ZAGREB, April 24, 2018 – Bosnia and Herzegovina is against the construction of the Pelješac bridge in Croatia before the two countries settle their outstanding border issues and that has been the country’s position for more than ten years, reads a statement the Chairman of Bosnia and Herzegovina’s collective Presidency Bakir Izetbegović sent the media on Monday, following the signing of a contract on the start of construction work on the Pelješac bridge.
The statement notes that the Presidency of Bosnia and Herzegovina in 2007 adopted a conclusion officially requesting Croatia not to start building the bridge until the outstanding issue of the sea border demarcation and Bosnia and Herzegovina’s access to the high seas was resolved.
Croatia was officially informed of this on several occasions, including by a letter in 2009 by then Presidency Chairman Nebojša Radmanović. That position was upheld in 2017 by the Parliament’s House of Representatives, which asked the Bosnia and Herzegovina Council of Ministers to send Croatia a note asking that all activities regarding the construction of the bridge be stopped until a full consensus was reached, Izetbegović says in the statement.
In late 2017, Croatian authorities received a letter from the European Commission in which they were explicitly warned that before the beginning of the construction work on the bridge, they would have to resolve the dispute with Bosnia and Herzegovina, Izetbegović says. “Despite these warnings, by signing the contract on the construction of the bridge Croatia has continued implementing the contentious project, and Bosnia and Herzegovina will bring this to the attention of the EC which is financing the project, as well as take other steps to protect its rights under the UN Convention on the Law of the Sea,” says the statement.
The ruling Bosniak Party of Democratic Action (SDA), too, issued a statement, describing the signing of the contract on the Pelješac bridge before the settlement of outstanding border issues as unacceptable, and warned that if construction work proceeded, the country’s authorities could launch proceedings against Croatia before an international court.
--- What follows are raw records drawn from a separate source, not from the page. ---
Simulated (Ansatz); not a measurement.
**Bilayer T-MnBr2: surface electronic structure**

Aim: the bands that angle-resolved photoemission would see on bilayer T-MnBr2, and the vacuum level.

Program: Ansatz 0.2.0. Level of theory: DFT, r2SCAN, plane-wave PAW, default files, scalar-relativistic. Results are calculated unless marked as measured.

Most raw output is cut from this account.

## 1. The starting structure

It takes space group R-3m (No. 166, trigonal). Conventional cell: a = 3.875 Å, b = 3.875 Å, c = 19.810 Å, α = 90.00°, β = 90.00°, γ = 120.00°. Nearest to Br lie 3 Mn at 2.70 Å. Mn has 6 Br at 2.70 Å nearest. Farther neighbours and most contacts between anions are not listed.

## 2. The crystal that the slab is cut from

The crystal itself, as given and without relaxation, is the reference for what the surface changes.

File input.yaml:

“Before the construction work on the bridge starts, the agreement on the border between Bosnia and Herzegovina and Croatia, signed in 1999 by then presidents Alija Izetbegović and Franjo Tuđman, must be ratified,” the party said, noting that Bosnia and Herzegovina must have access to the high seas in line with the UN Convention on the Law of the Sea.
The construction of the Pelješac bridge would be legal only after Bosnia and Herzegovina determines that its access to the high seas is in line with the UN convention and agrees to the construction work, the SDA said, calling on the European Commission to join in efforts to solve the dispute or Bosnia and Herzegovina would have to seek protection before an international court.